Without going into why I was doing so, today I had the "opportunity" to answer the question, "What is the square root of 523,457?" And I learned some mathematical truths by trying to answer this question.

I began be trying to factor it down to prime numbers -- but that left me with 11 x 23 x 2069. Then I tried factoring down an approximation of the original number, in this case, 523,456 = 8 x 8 x 8179. 8,179 is a prime number.

I finally came at it from the answer instead of the question, homing in on the answer I needed. The quick version is as follows, with the square root of 523,457 represented as x:

700 < x < 800

720 < x < 730

723 < x < 724

Anyway, the point of going on about this isn't to figure out the square root of this odd number, but to share something I discovered (for myself, not for the mathematical world at large, which surely has already figured this out). The original number, 523,457, is obviously not a perfect square because perfect squares never end in 7. I'd never realized the ban on sevens before, but it makes sense when you consider how you multiply multi-digit numbers.

Looking into this further, I realized that perfect squares always have to end in 0, 1, 4, 5, 6, or 9. I discovered this by squaring each of the first 10 numbers.

But I also discovered a pattern that I hadn't noticed before. Looking just at the last digit, if you start to list the perfect squares in order, those final digits follow the pattern 0, 1, 4, 9, 6, 5, 6, 9, 4, 1, 0, ... I find not only the existence of the pattern intriguing, but also the fact that it's a symmetrical pattern with an intervening zero.

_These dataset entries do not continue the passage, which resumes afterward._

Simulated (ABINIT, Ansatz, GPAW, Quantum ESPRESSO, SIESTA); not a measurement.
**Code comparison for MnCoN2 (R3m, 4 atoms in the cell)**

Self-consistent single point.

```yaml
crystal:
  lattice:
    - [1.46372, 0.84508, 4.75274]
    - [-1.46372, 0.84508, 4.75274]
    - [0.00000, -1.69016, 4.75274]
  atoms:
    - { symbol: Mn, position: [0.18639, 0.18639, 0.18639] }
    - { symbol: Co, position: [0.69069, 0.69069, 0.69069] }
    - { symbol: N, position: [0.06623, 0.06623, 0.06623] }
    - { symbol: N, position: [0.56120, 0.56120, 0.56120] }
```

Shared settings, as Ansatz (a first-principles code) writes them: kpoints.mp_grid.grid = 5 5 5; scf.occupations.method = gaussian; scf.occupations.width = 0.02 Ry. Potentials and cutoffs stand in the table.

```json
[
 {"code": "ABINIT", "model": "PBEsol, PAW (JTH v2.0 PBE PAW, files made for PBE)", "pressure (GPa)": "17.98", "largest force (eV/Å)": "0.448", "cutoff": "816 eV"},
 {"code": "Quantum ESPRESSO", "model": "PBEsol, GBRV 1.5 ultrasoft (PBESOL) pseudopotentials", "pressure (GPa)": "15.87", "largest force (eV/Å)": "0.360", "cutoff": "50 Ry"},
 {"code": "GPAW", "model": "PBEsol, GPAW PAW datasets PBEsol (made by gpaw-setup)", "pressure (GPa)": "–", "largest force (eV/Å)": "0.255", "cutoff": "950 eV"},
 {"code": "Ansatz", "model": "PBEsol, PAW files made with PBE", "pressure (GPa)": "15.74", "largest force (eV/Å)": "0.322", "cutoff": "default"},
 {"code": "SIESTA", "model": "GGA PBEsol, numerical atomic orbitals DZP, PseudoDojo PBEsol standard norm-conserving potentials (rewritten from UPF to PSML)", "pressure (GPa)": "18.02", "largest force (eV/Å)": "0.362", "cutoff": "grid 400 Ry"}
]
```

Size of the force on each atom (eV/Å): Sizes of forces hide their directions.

There's also a pattern to the rest of the perfect squares. If you drop the final digit of each perfect square, there is a stepwise addition pattern that shifts up whenever you reach a perfect square that ends with a 9. You'll have to look at it yourelf, but basically, you start at 0. When you hit 9, you start adding 1 to get each of the next perfect squares. When you hit the next perfect square that ends in 9 (49), then you start adding 2 to get the first digit of each number.

I know, most people will just think "so what?" But for me, I get a great feeling from discovering a truth for myself. I also love logic puzzles, and this is something of that sort. Now that I've figured this out, I'll have to try to find the underlying logic of the decimal system that makes this so. And I'll have to see if there is a similar pattern for perfect cubes.